Following the brief—and evidently cool—meeting between Obama and Putin on the margins of the June G8 summit in Northern Ireland, the White House turned its attention to preparing for the September summit. Administration officials indicated that, on the arms control front, they hoped the summit might produce agreed principles to guide negotiations of further nuclear arms cuts and a settlement on missile defense. U.S. officials met with their Russian counterparts in June and July to discuss these possibilities.

In a mid-June speech in Berlin, Obama outlined his thinking on next steps regarding nuclear arms reductions. He called for reducing New START’s limit of 1550 deployed strategic warheads by one-third and for “bold” reductions in tactical (non-strategic) nuclear weapons.

The president did not specify what relationship there might be between limits on strategic and non-strategic nuclear arms. In 2011, when his administration first began considering what might follow New START, U.S. officials expressed interest in a single limit covering all U.S. and Russian nuclear weapons, perhaps with a sublimit on deployed strategic nuclear warheads.

Administration officials have shown less interest in that approach recently, in part because such an all-encompassing agreement could be difficult to complete before Obama’s departure from office in January 2017. Officials have talked of different approaches to different classes of nuclear weapons. While the administration has in mind a specific reduction of deployed strategic forces, NATO continues to discuss what transparency and confidence-building measures would provide a basis for engaging Moscow on non-strategic nuclear weapons.

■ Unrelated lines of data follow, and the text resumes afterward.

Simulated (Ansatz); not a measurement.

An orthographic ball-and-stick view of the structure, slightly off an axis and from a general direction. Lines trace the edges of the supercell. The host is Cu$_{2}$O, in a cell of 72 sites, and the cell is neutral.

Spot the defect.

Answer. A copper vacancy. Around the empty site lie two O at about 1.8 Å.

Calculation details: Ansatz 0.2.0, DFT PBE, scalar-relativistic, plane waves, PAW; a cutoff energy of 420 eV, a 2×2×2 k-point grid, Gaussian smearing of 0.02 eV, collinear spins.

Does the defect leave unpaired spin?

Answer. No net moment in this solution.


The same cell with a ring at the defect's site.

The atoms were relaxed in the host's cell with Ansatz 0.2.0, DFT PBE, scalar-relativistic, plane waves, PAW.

According to U.S. officials, however, the Russians have not engaged on Obama’s Berlin proposals. Moreover, the Kremlin has offered no new ideas of its own for reducing nuclear arms—either strategic or non-strategic.

Administration officials also express frustration on missile defense. Although they attribute the March decision to cancel phase 4 of the European phased adaptive missile defense plan to factors other than Russia, they note that cancellation of phase 4 ended that part of the European missile defense plan over which Moscow had expressed the greatest concern.

In April, U.S. officials proposed an agreement on transparency that would entail exchanges of information regarding the planned number of key missile defense elements. That would permit Washington and Moscow each to have a fairly detailed forecast of the other’s missile defense programs. Those forecasts in turn would allow each side to calculate whether or not there was a serious threat to its strategic offensive ballistic missile capabilities.

This would be a more practical agreement than Moscow’s proposal for a legal guarantee that U.S. missile defenses not be directed against Russian strategic missiles. At some future point, a legal treaty limiting missile defenses might be appropriate. But the gap between offense and defense today and for the foreseeable future is so large that it is difficult to understand why a treaty would be necessary now. In 2018, the United States and Russia will each be allowed 1550 deployed strategic warheads. By that time, the U.S. military plans to have only 44 interceptors capable of engaging a strategic ballistic missile warhead; the Russian military has a slightly larger number of interceptors currently deployed around Moscow. These numbers of missile interceptors pose no serious threat to the other side’s strategic ballistic missile force.

The Russians responded to the April offer by expressing interest but continued to demand a legal guarantee that U.S. missile defenses not be directed against Russian missiles. Although Moscow said it would have a counterproposal, Security Council Secretary Patrushev brought nothing when he came to Washington in May, nor did Ministers Lavrov and Shoigu have anything new on missile defense when they met with Secretaries Kerry and Hagel in the early August “two plus two” meeting.

Already in July, U.S. officials had begun hinting that, absent indications of serious Russian engagement on these or other issues, such as trade and investment relations, the bilateral summit would be in jeopardy, particularly as the backdrop deteriorated. Putin’s campaign of domestic political repression has raised concern in Washington. Moreover, Edward Snowden’s stay in Moscow provoked a mini-crisis in bilateral relations all out of proportion given how the sides normally handle spy and defector cases.

It was a bit odd that the White House made its decision to pull the plug on the Moscow summit two days before the “two plus two” meeting on August 9. In any case, that meeting yielded nothing to suggest major progress could have been achieved in Moscow, though both sides cited it as demonstrating that, despite the summit’s cancellation, U.S.-Russia engagement continues.

Looking forward, the near-term prospects for progress on arms control—whether on further strategic nuclear reductions, confidence and transparency measures regarding non-strategic weapons or missile defense—are uncertain. The White House has left the door open, and U.S. officials continue to engage their Russian counterparts in hopes that Moscow might decide to take a more forthcoming approach. But there is also a risk that Obama will draw the conclusion that Putin cannot—or will not—engage seriously on issues key to his White House agenda. If so, the U.S.-Russia relationship could see a further degree of presidential disengagement.